ECB, rate cut is 25 points. Tajani frowns: “It’s too little”

The Governing Council of the ECB decided today to reduce the interest rate on deposits at the central bank by 25 basis points. The interest rate on deposits at the central bank will therefore be reduced to 3.50%, while the interest rates on the main refinancing operations and the marginal refinancing operations will be reduced to 3.65% and 3.90% respectively. The changes will come into effect on 18 September. Inflation expectations were also confirmed, with the latest projections by ECB staff placing headline inflation “on average at 2.5% in 2024, 2.2% in 2025 and 1.9% in 2026, as in the June projections”, the ECB note reads. . Compared to core inflation, however, the projections for 2024 and 2025 have been revised “slightly upwards, as increases in services prices were higher than expected”. At the same time, ECB staff continue to expect a rapid decline in core inflation, from 2.9% this year to 2.3% in 2025 and 2.0% in 2026.”

Domestic inflation remains high “as wages continue to grow at a sustained pace”, but “pressures on labour costs are easing and profits are partially cushioning the impact on inflation from rising wages”. Financing conditions remain tight and economic activity remains limited, reflecting weak private consumption and investment.” And regarding growth, “ECB staff projections point to an economic growth rate of 0.8% in 2024, 1.3% in 2025 and 1.5% in 2026, with a slight downward revision compared to the June projections, mainly due to the lower contribution of domestic demand in the coming quarters.”

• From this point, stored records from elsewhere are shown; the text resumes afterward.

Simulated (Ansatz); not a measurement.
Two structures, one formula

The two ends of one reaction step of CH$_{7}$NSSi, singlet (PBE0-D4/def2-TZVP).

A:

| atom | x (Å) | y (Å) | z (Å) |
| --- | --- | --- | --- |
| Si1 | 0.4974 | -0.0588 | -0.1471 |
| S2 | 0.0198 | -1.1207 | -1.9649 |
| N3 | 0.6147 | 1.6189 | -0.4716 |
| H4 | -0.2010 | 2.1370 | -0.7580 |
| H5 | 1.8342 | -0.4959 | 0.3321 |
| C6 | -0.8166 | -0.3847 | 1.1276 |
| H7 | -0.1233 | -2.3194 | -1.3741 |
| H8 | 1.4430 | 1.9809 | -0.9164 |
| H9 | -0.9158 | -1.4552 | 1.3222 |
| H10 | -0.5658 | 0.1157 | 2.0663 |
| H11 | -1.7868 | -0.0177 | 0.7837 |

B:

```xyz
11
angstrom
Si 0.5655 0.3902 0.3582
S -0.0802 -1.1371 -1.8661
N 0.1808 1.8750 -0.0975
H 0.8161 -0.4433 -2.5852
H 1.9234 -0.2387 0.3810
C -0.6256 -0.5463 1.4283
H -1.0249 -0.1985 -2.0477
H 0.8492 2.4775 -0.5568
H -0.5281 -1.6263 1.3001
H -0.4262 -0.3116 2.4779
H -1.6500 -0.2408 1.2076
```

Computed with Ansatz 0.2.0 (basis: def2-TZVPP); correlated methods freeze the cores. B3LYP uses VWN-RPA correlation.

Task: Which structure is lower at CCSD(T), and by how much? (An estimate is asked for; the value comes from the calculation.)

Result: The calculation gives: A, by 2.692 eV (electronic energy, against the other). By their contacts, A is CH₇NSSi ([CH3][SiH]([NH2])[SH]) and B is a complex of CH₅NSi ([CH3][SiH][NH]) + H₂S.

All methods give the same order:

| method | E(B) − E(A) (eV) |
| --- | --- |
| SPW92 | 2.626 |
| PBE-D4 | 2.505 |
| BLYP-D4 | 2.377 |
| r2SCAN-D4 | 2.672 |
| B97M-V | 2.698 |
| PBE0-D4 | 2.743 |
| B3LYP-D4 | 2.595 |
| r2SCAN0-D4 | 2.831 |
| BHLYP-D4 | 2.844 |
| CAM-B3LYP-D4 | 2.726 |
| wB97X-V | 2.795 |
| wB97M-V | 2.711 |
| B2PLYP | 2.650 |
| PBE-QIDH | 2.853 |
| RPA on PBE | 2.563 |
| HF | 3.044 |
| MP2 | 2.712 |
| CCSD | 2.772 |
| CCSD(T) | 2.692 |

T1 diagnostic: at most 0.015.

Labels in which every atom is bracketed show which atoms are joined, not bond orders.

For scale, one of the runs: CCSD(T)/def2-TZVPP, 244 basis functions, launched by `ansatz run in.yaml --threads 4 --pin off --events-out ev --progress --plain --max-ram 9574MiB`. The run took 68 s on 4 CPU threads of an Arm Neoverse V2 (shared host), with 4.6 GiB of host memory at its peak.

And here is Antonio Tajani’s reaction in the Senate: “I am quite optimistic about the economic situation. An important match is being played in Frankfurt. I expected a more courageous choice from the ECB in terms of rate cuts. 0.25% is too little. We need to focus on growth, inflation is falling. The Central Bank must be able to do more and I believe that the treaty that established the ECB must be modified, which cannot only be the guardian of inflation, but must govern the currency to support growth and the real economy,” Tajani insisted. “The cost of borrowing is excessive and there is no reason to cut it by just 0.25%. We must not exceed the rigorist whims that harm everyone’s economy, even Germany, which needs more industry,” he finally said.